I like refs for toy systems to simulate situations like locking. Also, ants.clj blew my mind with many, including myself calling it clojure’s killer app (it’s a compliment). Having said that, it depends on the application and sometimes it’s easier to do tests on the real thing.

@pmbauer, great catch. I’m liking smalltalk system more and more in terms of code versions being loaded/cached from the database, so recently I’ve been thinking about how and whys of syncing with blockchain (which serves the purpose of versioning really well) as well as a local file version.

Being completely transparent with what my thoughts are on convex lisp, I think it’s going to be hard to get people to move off the two standards right now, which bitcoin and evm. Stellar tried and failed. Algorand is doing pretty well but it’s integrating the evm. However props to Mike for giving it a go and his language is very similar to clojure, which would be great for clojure newbs to dip their toes in at a real distributed system.

I’m more in favour for developing with evm but ultimately, it not a race nor a competition and I’m going to be supporting people that do cool shit.

If I have a User and I need to transact the “balance” when say I transfer money between two users, but the rest of the User data is transactionaly independent, like updating the email or phone number.

Since I want a mutable User, I’ll use an Atom to store the User state, and I could use a Ref to store the balance inside the User atom:

(def user
  (atom
    {:email "user@user.com"
     :phone [111 222 3333]
     :balance (ref 200)}))

You can see an atom won’t work here, because we need to transact between two users, and you can’t do a swap over two atoms together, that’s why a “ref” is needed here.

We could wrap the user in a ref instead of an atom, that would work as well, but the “email” and “phone” don’t need transactions across users, only within the same user, so a “ref” isn’t needed for those and I think would be slower, though I’m not sure.

Now I also need to store all my users, and I want to be able to add/remove users. So I’m going to have a map of username → User instead of a single user:

(def users
  (atom
    {:user1
      (atom
        {:email "user@user.com"
         :phone [111 222 3333]
         :balance (ref 200)})}))

But now why keep all these inner atoms and inner refs? It even gets confusing if say you’re modifying the outer atom in one thread and the ref in another, what happens?

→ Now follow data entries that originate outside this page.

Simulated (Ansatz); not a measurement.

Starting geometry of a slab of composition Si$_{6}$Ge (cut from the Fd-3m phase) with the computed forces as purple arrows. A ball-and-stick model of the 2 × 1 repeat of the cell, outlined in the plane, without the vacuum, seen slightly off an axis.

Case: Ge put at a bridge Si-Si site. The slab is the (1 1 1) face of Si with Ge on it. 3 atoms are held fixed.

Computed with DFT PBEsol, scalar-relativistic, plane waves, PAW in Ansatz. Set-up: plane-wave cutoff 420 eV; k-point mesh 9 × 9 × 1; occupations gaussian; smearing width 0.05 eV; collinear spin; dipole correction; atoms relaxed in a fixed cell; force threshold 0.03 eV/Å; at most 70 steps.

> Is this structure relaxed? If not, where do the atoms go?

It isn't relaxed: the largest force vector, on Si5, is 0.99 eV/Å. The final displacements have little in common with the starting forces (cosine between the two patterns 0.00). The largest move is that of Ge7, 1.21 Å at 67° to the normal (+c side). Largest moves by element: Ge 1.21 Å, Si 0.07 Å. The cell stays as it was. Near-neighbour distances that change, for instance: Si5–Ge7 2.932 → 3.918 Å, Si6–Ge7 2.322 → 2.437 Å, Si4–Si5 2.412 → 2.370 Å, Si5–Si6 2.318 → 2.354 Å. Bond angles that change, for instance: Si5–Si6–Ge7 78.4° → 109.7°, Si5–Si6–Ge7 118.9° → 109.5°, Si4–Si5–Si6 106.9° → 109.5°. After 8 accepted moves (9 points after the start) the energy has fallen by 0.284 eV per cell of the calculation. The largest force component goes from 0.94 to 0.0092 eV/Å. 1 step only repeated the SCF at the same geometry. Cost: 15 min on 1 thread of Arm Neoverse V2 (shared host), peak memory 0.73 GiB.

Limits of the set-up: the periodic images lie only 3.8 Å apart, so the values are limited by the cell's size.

So you’ll often just remove them:

(def users
  (atom
    {:user1
      {:email "user@user.com"
       :phone [111 222 3333]
       :balance 200}}))

The ref isn’t needed anymore because the balance transaction would have been between two users, and now that’s a single atomic swap which handles the transaction.

In my experience this is the kind of scenario where it’s why I don’t end up using refs.

Even if you took this further, say we have Business which also has “balance” that can transfer money back and forth to Users. We need transactional support again to make sure we added and removed successfully to the User and from the Business.

(def users
  (atom
    {:user1
      {:email "user@user.com"
       :phone [111 222 3333]
       :balance 200}}))

(def businesses
  (atom
    {:business1
      {:balance 3450}}))

Here we need a solution for the transaction accross User balance and Business balance again. We could make the “balance” a ref again, or we could make the “users” and “businesses” maps a ref instead of an atom, etc.

But here too, I think quickly you figure out why not have a state map:

(def datastore
  (atom
    {:users
      {:user1
        {:email "user@user.com"
         :phone [111 222 3333]
         :balance 200}}
     :businesses
      {:business1
        {:balance 3450}}}))

Now I think there could be a performance argument. If you’re modifying this atom a lot, there’ll be a lot of contention, so maybe a design as one of the ones we had before, where the state was broken down into more vars or had some inner atoms or refs could improve performance. That said it gets tricky, refs incur more performance cost than atoms for example, so it’s hard to say which will perform best for your usage patterns.

Others have already said much the same in more detail and quite eloquently, so here’s a brief summary of my own experience. I was excited by and used STM when I was first transitioning to Clojure from Java with scattered mutable state. But as I learned better how to idiomatically use the powers of swap! combined with update and threading macros I realized I did not need it, that I was better off organizing all my state into a single atom.

It’s potentially useful where you need multiple mutable states which are related but not always updated together, and you want an optimistic locking protocol.

For example, a job scheduler might have a some data structures representing a job record, with its attendant job state (executing, pending, etc) and other bits, and then might have another set of data structure representing workers that execute jobs, worker state (e.g. health monitoring), jobs dispatched to them, and so on.

Dispatching a job to a worker means you might want to change job state and worker state in a logical transaction, and the STM will do this nicely as an alternative to a pessimistic locking model and a lock hierarchy.

A single atom might not be ideal because if there can be frequent changes to job state and worker state that are independent of the job/worker relationship.

Anyway, just an example. There are multiple ways to design these problems, but I have used the STM for a problem similar to the one I outlined (though that’s probably the only time I’ve used Clojure STM). There are also performance considerations of optimistic vs pessimistic locking which will affect design too.